Checklists, analyses, rollercoaster emotions, and devious plans are normal when you are looking for the right partner. Perhaps Ingebjørg’s five tips can help?
Almost every single young person is on the lookout, although how serious or purposeful they are may vary. They’re on the hunt: looking for someone to spend time with, laugh with, kiss and perhaps marry.
We can have checklists, analyses, rollercoaster emotions and devious plans in the hope of finding the right partner. Sometimes they work, but often they don’t. Then perhaps it works out when you least expected it … or when you did expect it, having worked hard towards making a friendship something more.
Christians are also on the hunt. Most of us have to go through the same frustrations and rollercoaster ride as everyone else, but nevertheless we do have some strategies and frameworks that make things different for us. Here are some tips for you who are looking for a partner. Some of the tips apply to everyone, but some are primarily for those of us who are Christians and who relate to God’s thoughts and His plan for our life. Good luck!
1. It’s actually not a hunt.
There are certain things the Bible consistently mentions in the context of romantic partners and relationships: humility, encouraging each other, and only looking to God for affirmation and status. We are told to ‘win our spouse in holiness and honour’. Finding a romantic partner isn’t something that you can make happen, your partner isn’t a trophy. You mustn’t trick or try to convince the other person. Be humble, up front (don’t play with feelings!), real and secure in the knowledge that you are affirmed by God, not by your partner or your marital status.
2. Give enough of yourself.
The person who you are trying to make an impression on deserves to see who you really are, not just a safe, neutral mask that you put on. Only then will the other person have the chance to love the real you, not just a fake ideal. Dare to reveal yourself. Dare to show weakness, dare to laugh really loudly, even dare to fart when you’re together. At the same time you can (and it’s a good idea) set limits on how much you say and do. Physical and emotional intimacy aren’t tools to win a person, you give them to someone you are already committed to.

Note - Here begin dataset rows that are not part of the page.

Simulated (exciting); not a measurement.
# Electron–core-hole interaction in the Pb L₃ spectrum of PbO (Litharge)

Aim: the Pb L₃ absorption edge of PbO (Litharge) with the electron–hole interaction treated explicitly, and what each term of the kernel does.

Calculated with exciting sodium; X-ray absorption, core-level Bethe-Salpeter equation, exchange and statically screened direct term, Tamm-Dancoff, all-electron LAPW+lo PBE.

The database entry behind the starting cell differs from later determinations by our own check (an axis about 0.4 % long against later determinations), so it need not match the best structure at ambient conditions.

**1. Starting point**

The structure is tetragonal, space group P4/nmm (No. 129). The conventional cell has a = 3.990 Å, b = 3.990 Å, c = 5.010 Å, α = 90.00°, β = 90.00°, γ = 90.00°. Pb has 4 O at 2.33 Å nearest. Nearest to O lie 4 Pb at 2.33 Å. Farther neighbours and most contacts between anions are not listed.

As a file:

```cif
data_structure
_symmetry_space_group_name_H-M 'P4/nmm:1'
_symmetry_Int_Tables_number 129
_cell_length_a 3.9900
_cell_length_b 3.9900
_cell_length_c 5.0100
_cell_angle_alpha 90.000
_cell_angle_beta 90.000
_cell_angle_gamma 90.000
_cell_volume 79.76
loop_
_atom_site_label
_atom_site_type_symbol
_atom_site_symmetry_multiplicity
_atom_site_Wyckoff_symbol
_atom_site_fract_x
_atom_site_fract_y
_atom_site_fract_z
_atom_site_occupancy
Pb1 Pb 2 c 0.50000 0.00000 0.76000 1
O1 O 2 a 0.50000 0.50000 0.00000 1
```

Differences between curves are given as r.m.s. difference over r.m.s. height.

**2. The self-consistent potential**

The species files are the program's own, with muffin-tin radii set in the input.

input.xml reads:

3. Be the person you want to get.
We can so easily become selfish when we’re looking for a romantic partner. We look for someone who can affirm, comfort and complement us. What about moving the focus from what you demand/need/want towards thinking mostly about how you can be good for the other person, and how you can create something great together? I’m sorry to have to shatter the dream, but you won’t be automatically secure, up front and happy as soon as you start dating. Don’t look for someone who can ‘fix’ you, but prepare yourself to be a resource for the other person.
4. Have the right points on your checklist.
Don’t reject someone just because they have a gap in their teeth or speak the wrong dialect. Don’t fall for someone who sings beautifully if they don’t share your values. You may have lots of criteria that you want your partner to fulfill, so practice letting the less important, surface things mean less, but don’t let go of the core values: find someone who is Christian, who you can talk to, who you trust and who you can be yourself with, even on the worst of days. That’s what will count in the long run.
5. Remember that you are not defined by your marital status!
Focus on meaning something for the person you meet today, whether or not they are a potential partner. Build your identity on what God says about you.